Headgasket progression?

I’ve done 5+ headgasket jobs on 3.4 equinoxes. Current job has coolant stain on side of head. Close to water port from head to intake. I see torn gaskets on almost all my jobs. This could cause an external leak? The suv has an overheating situation. 200-220f temp swings. I plan on doing the heads as I don’t think the intake





gasket is cause of running hot issue.

I’m presuming you’ve already done a compression test, and you don’t see any clearly defined cylinder head/block interface leak. hmm … well, you could do the obvious experiment, replace that gasket, put everything back together, and give it a drive-test. That’s about the only way to know for sure whether the intake manifold/cylinder head interface problem is the actual cause of the engine overheating. The downside risk is the engine may still overheat, then you’ll have to take everything back apart remove the head anyway, wasting your time.

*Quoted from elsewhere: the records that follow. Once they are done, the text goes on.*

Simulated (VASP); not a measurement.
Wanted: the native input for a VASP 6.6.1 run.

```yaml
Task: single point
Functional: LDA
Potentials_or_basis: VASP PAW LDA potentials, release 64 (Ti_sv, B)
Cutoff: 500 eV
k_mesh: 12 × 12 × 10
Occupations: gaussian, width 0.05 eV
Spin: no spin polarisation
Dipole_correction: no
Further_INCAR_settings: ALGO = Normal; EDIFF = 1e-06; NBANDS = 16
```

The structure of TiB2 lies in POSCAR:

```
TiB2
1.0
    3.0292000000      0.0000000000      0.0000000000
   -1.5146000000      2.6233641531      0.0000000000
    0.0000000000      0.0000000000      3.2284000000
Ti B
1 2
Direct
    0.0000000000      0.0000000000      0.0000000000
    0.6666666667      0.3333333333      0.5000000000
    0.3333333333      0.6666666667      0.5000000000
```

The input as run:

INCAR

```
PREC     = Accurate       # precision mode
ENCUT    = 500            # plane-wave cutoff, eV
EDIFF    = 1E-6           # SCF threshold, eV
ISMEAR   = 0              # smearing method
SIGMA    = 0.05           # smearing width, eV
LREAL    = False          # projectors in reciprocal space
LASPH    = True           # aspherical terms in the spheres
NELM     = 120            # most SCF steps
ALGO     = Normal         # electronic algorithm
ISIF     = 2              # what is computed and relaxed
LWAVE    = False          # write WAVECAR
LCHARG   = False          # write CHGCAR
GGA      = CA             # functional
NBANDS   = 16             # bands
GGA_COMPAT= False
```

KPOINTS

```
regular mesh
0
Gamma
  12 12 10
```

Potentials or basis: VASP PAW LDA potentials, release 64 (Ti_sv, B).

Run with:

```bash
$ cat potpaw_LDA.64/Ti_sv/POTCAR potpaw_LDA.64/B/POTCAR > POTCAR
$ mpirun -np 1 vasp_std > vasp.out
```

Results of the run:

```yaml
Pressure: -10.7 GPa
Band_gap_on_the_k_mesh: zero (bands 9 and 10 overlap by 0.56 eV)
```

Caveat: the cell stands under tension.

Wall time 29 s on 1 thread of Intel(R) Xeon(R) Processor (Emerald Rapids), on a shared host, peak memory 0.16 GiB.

The intake gasket is plastic and is is in fairly good shape except for ribs on end. You can still buy new plastic gaskets and also steel versions. A new plastic one will work fine for a long time. I’m just thinking about what an external coolant leak could do to cause overheating. A leak would result in lower system pressure and cause overheating? I just got suv so I have no history. Seller was original owner.
Well, new headgaskets would be nice. For peace of mind.

I expect any car’s cooling system would have great difficulty to maintain the coolant temp within the normal range unless the entire cooling system is air tight. You’d think for a really small leak, other than having to add coolant once in a while, it could handle that; but the problem probably is the leak isn’t constant, comes and goes, changes with temperature, so those changing conditions makes maintaining the cooling system temperature within a narrow range more difficult.

My truck’s cooling system wasn’t maintaining the proper temp range 2 or 3 years ago. No leaks I could see. Then I noticed the radiator cap’s gasket had some minor cracking. Replaced the cap, problem immediately solved.

Removing heads at this point is fairly easy. Only thing that is issue are rusty manifold coupling nuts/studs. I usually break 2 of 3. I heard a talented person could remove both heads and leave pipe in place. Seems very awkward.

Where my Corolla’s exhaust manifold output connects to the exhaust system’s right angle pipe is located in a difficult to access location, so I could see why it might be pretty awkward. Maybe requires some purpose-built tools, and if you don’t have them, it is easier to just bite the bullet & remove the pipe.

Yeah but when they get older their back will be calling them stupid for doing so… :wink:

It would have to take 2 maybe 3 guys to do it though, the 3rd guy gets a head handed off to them or something…
I guess you could always rig up a jig to hook a cherry picker to lift it out of the engine bay…

The hex on studs makes removing them pretty easy. After the hex nut shears off. Napa sells studs with hex and without

Whatever you decide, be sure to replace the oil pump drive o-ring while you have the intake off to avoid future oil leaks.

I had a leak on a gm 3.1 from that o-ring. In 2000? The o-ring is for oil control. There is also a steel coolant pipe that has o-ring and it’s real close. The pipe could leak and be cause of stain on side of head.